Frascati is a white wine named after the town of Frascati, just on the outskirt of Rome, and during the 80s one of the most famous and exported Italian wine, a fame that slowly came to an end due to the poor quality Frascati that was being produced to satisfy the demand.
Frascati was one of Italy’s first DOC wines and was often described as “The Golden Wine” by the Romans because of its colour and value. The Frascati appellation is a blend of different white grapes, usually, but not always, including Malvasia Puntinata, Trebbiano Toscano and Malvasia del Lazio amongst the others.

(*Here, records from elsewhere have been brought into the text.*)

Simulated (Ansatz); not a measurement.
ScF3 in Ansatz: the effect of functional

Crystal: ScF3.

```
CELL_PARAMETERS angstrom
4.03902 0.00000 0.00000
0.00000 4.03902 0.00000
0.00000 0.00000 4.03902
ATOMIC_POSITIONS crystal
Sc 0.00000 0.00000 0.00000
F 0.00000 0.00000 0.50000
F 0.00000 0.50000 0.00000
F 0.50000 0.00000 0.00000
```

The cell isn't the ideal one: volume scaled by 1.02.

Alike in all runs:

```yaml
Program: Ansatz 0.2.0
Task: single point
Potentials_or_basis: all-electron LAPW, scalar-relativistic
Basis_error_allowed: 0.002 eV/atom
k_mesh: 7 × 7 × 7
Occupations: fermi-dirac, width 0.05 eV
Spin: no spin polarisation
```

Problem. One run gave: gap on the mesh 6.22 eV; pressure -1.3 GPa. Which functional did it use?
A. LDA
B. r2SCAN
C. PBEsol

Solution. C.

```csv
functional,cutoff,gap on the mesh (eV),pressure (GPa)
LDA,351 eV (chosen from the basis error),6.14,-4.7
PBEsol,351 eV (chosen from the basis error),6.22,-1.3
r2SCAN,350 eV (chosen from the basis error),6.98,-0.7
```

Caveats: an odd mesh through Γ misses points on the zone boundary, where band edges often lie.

Frascati DOC is available in two versions, Secco and Amabile. The Frascati secco is the dry version of Frascati we all know, and the Amabile is the medium sweet version, only known and consumed locally. A Frascati Superiore, that in 2011 became DOCG, is also produced, requiring the wine to be at least 11.5% in alcohol content, however, nowadays, all Frascatis are well above the 11.5% so the alcohol distinction is not used anymore to differentiate one wine from another but it is the winemaker that decides, based on the vintage, whether to produce a Frascati or a Superiore, for a superiore a lower yield is required. A wood aged Frascati Superiore Riserva DOCG is also available.
Frascati, despite several attempts and plenty of new producers making great wines, has not been able to recover from the image issues yet, and it has almost disappeared from supermarkets’ shelves and restaurants’ wine lists.